According to a report from Monday, February 27th, the Securities and Exchange Commission subpoenaed the popular online broker Robinhood over its cryptocurrency offering. The subpoena was, reportedly, issued shortly after FTX filed for bankruptcy.
SEC Issed a Subpoena to Robinhood Soon After the Collapse of FTX
According to a Monday report, the online broker Robinhood received a subpoena from the SEC sometime after Sam Bankman-Fried’s FTX filed for bankruptcy. The exact aim of the Commission’s investigation is not yet known, but it relates to the broker’s cryptocurrency offering.
Robinhood started offering Bitcoin and Ethereum trading already in 2018, and by early 2023 its commission-free digital asset trading features a wide selection of tokens. The broker’s cryptocurrency trading volume saw a notable decline throughout the “crypto winter” of 2022 but the company has since reported a staggering jump in volume during the January rally.

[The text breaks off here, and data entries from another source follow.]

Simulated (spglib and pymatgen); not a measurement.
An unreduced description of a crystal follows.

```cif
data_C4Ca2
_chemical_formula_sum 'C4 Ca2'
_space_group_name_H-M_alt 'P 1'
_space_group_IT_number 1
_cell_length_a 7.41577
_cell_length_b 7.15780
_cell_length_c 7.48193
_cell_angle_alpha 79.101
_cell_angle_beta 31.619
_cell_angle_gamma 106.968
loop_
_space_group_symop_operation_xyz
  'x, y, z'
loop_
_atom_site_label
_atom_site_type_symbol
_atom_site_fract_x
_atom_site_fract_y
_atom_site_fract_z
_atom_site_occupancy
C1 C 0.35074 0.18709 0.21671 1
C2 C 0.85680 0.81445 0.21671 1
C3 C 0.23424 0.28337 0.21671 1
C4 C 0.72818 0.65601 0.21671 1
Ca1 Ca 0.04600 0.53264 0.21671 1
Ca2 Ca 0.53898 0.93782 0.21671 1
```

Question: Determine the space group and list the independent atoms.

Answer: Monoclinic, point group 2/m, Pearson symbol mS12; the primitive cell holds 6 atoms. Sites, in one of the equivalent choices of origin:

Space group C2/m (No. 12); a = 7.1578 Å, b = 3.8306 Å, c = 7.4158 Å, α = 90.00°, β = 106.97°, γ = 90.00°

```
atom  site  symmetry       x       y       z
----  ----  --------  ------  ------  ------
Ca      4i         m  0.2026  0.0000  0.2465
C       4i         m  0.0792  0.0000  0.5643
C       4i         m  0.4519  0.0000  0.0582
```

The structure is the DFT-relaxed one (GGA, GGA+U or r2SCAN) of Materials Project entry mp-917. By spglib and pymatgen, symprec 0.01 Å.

The online broker already found itself at the receiving end of an SEC enforcement action. In late 2020, the Commission charged Robinhood with misleading its customers over revenue sources and with failing to satisfy its Duty of Best Execution. At the time, the platform agreed to settle and paid $65 million.
SEC Increasingly Targeting Digital Assets
Thanks to his aggressive approach to digital assets, SEC’s Chair Gary Gensler has come to be viewed as a bit of a villain by the online crypto community. His agency’s actions have also been met with criticism from outside the industry with representative Tom Emmer even calling it a “shakedown authority” at one point. However, according to a document published in January, the White House is pleased with the SEC’s handling of the crypto industry.
On its “warpath,” the Commission undertook enforcement actions against multiple well-known names in the industry most recently targeting the cryptocurrency exchange Kraken for its staking service. Additionally, while SEC has been targeting firms that held an initial coin offering (ICO) since the publication of the DAO Report, it also set a troubling precedent when it ruled that LBRY’s LBC also constitutes a security despite never being part of such an offering.
Despite the possible precedent set by the decision pertaining to LBC, SEC is, according to some experts, set to lose its long-standing lawsuit against Ripple Labs whose XRP token also was never part of an ICO. The agency also came under fire for its efforts—or lack thereof—after the scale of FTX’s fraud and misconduct was revealed in the aftermath of the exchange’s collapse.